I think Open Source is an incredible resource for learning. There is a bazillion lines of code on GitHub doing all kinds of things. Investing time into reading some of it has proven to be extremely valuable to me. Currently I am focusing on Babel, the JavaScript transpiler 1. Today I spent some time looking into babel-generator 2 which is responsible for turning an abstract syntax tree (AST) into JavaScript source code. This is the last step that Babel runs after all code transformations have been applied. Going through this process should not be terribly difficult since the abstract syntax tree contains all the information about the program, right? When I first learned about ASTs I spent some time on astexplorer.net3 observing this transformation. It lets you write JavaScript code and see the corresponding AST right next to it. After going through some examples I realized that printing small things like individual expressions is quite easy. All you have to know is how the node type encodes the information about the aspects of the syntactic element and how to express it in JavaScript syntax. But reading into the source code of the generator I found some very interesting aspects of the code generation process. For this post I picked one particular example that I will go through in detail now.

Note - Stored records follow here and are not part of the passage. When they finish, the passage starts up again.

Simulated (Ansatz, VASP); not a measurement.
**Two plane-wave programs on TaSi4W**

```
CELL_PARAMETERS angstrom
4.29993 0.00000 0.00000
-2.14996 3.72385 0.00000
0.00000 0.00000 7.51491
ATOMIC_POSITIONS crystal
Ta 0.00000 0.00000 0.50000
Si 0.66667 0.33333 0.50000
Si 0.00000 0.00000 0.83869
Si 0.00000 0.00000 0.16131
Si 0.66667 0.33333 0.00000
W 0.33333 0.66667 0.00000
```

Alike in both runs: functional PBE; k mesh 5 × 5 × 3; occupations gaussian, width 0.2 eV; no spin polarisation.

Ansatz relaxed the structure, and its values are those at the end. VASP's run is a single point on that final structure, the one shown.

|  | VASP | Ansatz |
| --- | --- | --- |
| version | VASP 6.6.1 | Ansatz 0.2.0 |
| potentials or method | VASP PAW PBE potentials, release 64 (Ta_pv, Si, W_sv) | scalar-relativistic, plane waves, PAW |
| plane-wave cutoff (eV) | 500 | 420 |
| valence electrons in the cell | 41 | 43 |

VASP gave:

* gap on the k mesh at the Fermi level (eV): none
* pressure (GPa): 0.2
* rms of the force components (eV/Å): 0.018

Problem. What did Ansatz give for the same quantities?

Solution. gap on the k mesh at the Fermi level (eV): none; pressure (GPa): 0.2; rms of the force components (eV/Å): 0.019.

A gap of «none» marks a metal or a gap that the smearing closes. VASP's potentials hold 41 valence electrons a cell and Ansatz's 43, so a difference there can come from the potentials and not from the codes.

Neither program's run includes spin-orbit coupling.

Naively printing an expression based on its AST representation

The input that is fed into babel-generator is an AST. Consider the following AST:

{
	type: "BinaryExpression",
	operator: "+",
	left: {
		type: "Identifier",
		name: "a"
	},
	right: {
		type: "UpdateExpression",
		operator: "++",
		prefix: true,
		argument: {
			type: "Identifier",
			name: "b"
		}
	}
}

Now I want to figure out the source code for this. I guess my first naive approach would be to walk through the graph depth-first and print nodes as I go. Lets see what we get:

  1. BinaryExpression: Print left, operator and then right

  2. Identifier: Print name "a"

  3. Print operator "+"

  4. UpdateExpression: prefix is true, therefore print operator and then argument

  5. Print operator "++"

  6. Identifier: Print name "b"

Putting together all the print statements yields the source code a+++b. Is this correct? It certainly is syntactically correct, but does it preserve the semantics of the AST?

Inserting additional constructs might be required

What happens is that a+++b is evaluated as (a++)+b which is not the expression the AST above describes and really produces a different result and side effects. Sometimes whitespace, parentheses and semicolons might be necessary in order to preserve correct semantics. This particular example can be solved by inserting a space between the pluses:

a+ ++b // Correct, evaluates as a+(++b)
a+++b // Incorrect, evaluates as (a++)+b
a++ +b // Incorrect, same as a+++b

Babels algorithmic solution for this is simple: Whenever the current code ends with a plus and something starting with a plus should be appended, it inserts a space between the two pluses. But this is a really specific rule to one kind of problem and there are many other cases where whitespace, parentheses or semicolons are necessary.

Abstract syntax trees contains a lot of implicit information

From the example presented here I learned that an AST contains a lot of implicit information that has to be taken into account when converting it into source code. When is a semicolon necessary? When is whitespace necessary? There are obvious cases like the space character after the const keyword, but there are more nuanced cases like a+++b. They might be syntactically correct with or without whitespace in certain places but mean different things. And a source code generator that works with an AST has to respect all these rules. In conclusion: The work performed by babel-generator is way more difficult than I expected it to be!

Having thought about this for a while now I think the fundamental problem is the following: an AST is a much richer structure than a string or sequence of tokens. The string representation of the program needs additional helper constructs that group and order different parts, while the tree structure encodes this in its relations between nodes. From this perspective, an AST seems like a much more natural although less flexible representation of a program.